The University announced this week that it has succeeded in increasing workers' wages months ahead of the schedule planned last spring.
As of Sept. 3, the University directed funds in excess of $1 million to the salaries of all non-union non-exempt workers to bring them up to or above market average as dictated by relevant market surveys.
The campaign to raise wages was initiated by the student, faculty and staff group WROC — Workers' Rights Organizing Committee — last year. After several rallies and presentations last semester, the matter was referred to the University Priorities Committee.
The committee reviewed the matter and made a recommendation to former President Shapiro who committed to raise wages, allocating $400,000 from the President's Fund last spring.
Shapiro had hoped to close the gap between University wages and the market average by one third. Over the summer, however, the cost was recalculated, raising the response level to bridging the gap by one half.

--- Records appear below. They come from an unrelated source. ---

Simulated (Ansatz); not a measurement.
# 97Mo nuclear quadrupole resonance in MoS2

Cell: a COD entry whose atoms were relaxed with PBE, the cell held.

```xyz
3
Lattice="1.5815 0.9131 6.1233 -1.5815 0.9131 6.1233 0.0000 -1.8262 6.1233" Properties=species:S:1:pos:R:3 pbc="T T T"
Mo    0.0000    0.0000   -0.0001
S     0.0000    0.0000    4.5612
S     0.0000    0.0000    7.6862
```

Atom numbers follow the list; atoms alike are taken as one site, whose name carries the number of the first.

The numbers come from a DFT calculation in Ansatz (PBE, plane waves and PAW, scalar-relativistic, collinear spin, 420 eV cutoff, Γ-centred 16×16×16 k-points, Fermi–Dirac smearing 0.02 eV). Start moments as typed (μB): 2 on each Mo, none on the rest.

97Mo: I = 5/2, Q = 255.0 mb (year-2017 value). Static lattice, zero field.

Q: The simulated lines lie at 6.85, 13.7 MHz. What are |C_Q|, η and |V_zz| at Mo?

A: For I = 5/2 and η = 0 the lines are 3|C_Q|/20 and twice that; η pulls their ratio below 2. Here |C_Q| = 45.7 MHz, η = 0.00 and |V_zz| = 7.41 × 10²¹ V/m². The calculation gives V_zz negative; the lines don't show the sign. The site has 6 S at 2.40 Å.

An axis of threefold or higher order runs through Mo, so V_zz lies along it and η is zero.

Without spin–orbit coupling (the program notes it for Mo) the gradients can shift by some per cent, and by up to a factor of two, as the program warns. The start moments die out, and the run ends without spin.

Not only were individual wages raised, but the number of workers affected was also increased. Now 1,600 workers will benefit from this wage increase.
"We are very pleased that we were able to find the funds," said Vice President for Finance and Administration Richard Spies GS '72. "It's a very good outcome."
More information was gathered over the summer, allowing for a substantial increase and plans to eliminate the remaining gap completely in the next year's budget, according to President Tilghman.
"It is very important that the University pays all of it workers fairly," said Tilghman. "We have a uniform agreement and we should hold to that standard."
Tilghman also emphasized WROC's important role in the campaign.
"We are indebted to the students who brought to our attention these inequities," said Tilghman. "A system has been put in place that will monitor these kinds of things more closely in the future."
In addition to raising wages to or above market average, defined as 101 percent of the average salary, the funding will be used to provide fringe benefits to more University workers.

Benefits such as health insurance will now be extended to staff engaged in "casual labor" — workers employed for short periods of time without commitment and without fringe benefits.
Currently, only the non-union, non-exempt, bi-weekly paid workers will be affected. But once the union discussions are concluded, the changes will be applied to the University's union workers as well. These include clerical, service, maintenance and library staffs.